How NSA access was built into Windows

Marc Schwartz marc_schwartz at comcast.net
Thu Jan 18 13:58:19 UTC 2007


Les wrote:
> On Wed, 2007-01-17 at 11:50 -0600, Marc Schwartz wrote: Snip
>> And that is dedicating the entire 17 TFLOP system just to break
>> _one_ key.
>> 
>> 
>> The current concensus age of the universe in years:
>> 
>> 1.37e+10
>> 
>> 
>> Nuff said?
> snip
> 
> No one has ever broken a crypto system by pure brute force, no matter
>  what you may think.  This is an argument put up by the uninitiated
> to substantiate their belief that they are secure.

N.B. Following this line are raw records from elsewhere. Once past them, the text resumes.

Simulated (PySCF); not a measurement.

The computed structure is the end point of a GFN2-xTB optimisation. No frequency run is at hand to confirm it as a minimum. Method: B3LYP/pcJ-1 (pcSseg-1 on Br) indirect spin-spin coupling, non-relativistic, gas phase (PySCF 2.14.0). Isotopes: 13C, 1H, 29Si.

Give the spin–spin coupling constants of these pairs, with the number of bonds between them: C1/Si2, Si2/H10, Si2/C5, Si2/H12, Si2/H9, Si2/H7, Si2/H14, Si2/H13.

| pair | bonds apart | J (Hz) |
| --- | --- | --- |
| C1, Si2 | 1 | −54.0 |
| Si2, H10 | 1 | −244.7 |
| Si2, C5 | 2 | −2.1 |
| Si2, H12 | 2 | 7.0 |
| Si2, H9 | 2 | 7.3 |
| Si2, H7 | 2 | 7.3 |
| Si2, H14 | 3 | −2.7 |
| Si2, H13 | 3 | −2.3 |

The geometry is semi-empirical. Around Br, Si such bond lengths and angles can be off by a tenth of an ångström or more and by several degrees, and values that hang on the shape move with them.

I never stated that any crypto system has been "broken" using brute
force. Breaking an algorithm or system infers that something
meaningfully short of brute force at the advertised key length is an
alternative.

> There are dozens of different algorithms used, purmutations of how
> systems are broken and in any event encryption is not just the XOR of
> a random stream with data any longer (although that is used in some
> moderately secure systems).

There are many methods used for engaging in cryptanalytic attacks and
anyone with 30 seconds of Google time can easily locate many of them.

However, the notion of "breaking" reasonably strong crypto is predicated
not on the system being rendered "transparent", but on the effective
strength of the system relative to it's advertised key length.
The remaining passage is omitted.